The Gateway Arch represents westward expansion and a point of view that equated settler expansion on the continent with rebellion against the British crown. The St. Louis Courthouse, site of the Dred Scott decision, connects Indigenous history to African American history, particularly in terms of how white people assumed dominance over the two cultures, and the consequences that ensued for each. Notably, racial color terms are not present in historical speech at this early stage. Indeed, Richter asserts that “Europeans most often used the term American to describe descendants of the original inhabitants” (3).

Chapter 1 presents Richter’s unique method of historical reconstruction through imaginative scenes retold from Indigenous perspectives; it is the Indigenous people who are “discovering” the Europeans and their world. De Soto and Cartier are seen in terms of the impact they had on the Indigenous population. Europeans are referred to by the names that population gave them—“woodworkers,” “clothmakers,” “metalworkers,” “axe makers”—highlighting a relationship that was initially built around Cultural Accommodation as both Indigenous groups and white colonists saw one another as trading partners rather than competitors for the land and its resources.

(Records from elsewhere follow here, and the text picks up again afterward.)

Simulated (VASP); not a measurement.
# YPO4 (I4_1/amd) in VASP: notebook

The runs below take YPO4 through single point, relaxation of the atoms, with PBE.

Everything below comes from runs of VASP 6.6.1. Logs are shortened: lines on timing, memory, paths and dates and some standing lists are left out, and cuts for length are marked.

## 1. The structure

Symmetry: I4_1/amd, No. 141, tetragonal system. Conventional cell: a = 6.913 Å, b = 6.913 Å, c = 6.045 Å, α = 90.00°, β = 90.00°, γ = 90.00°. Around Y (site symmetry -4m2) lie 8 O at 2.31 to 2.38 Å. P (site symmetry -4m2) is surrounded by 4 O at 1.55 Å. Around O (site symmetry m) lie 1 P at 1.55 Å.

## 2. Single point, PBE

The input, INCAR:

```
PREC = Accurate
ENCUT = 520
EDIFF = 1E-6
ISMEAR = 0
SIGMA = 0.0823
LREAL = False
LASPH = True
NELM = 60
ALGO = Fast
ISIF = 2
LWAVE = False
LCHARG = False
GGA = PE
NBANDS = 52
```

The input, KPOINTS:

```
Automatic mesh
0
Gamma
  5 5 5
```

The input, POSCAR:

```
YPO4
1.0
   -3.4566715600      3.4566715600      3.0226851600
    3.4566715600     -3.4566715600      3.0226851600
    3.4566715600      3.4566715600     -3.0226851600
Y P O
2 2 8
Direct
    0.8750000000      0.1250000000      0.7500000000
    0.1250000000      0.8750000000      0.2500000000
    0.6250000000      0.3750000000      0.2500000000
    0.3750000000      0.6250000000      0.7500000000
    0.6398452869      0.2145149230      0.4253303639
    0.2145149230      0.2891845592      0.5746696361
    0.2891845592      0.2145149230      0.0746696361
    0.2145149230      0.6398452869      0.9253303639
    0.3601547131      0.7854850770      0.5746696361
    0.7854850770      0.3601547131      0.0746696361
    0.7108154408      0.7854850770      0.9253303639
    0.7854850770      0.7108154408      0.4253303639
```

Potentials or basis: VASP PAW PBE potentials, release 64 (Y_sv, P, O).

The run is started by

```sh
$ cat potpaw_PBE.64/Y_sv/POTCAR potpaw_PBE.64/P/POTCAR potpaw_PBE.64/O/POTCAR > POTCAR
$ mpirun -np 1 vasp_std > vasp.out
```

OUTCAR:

At the chapter’s end, Richter makes the point that not all the misfortunes faced by Indigenous peoples were caused by the European settlers:

Cahokia disappeared from the map sometime around 1400, long before even the first rumor of Europe arrived on Native shores, and it is quite possible that Stadacona and even Cofitachequi would also have disappeared even if Cartier or de Soto had never existed (39).

He further emphasizes that Euro-Indigenous relations were initially marked by alliances, curiosity, and a desire for trade, although these relations became more strained in the 18th century.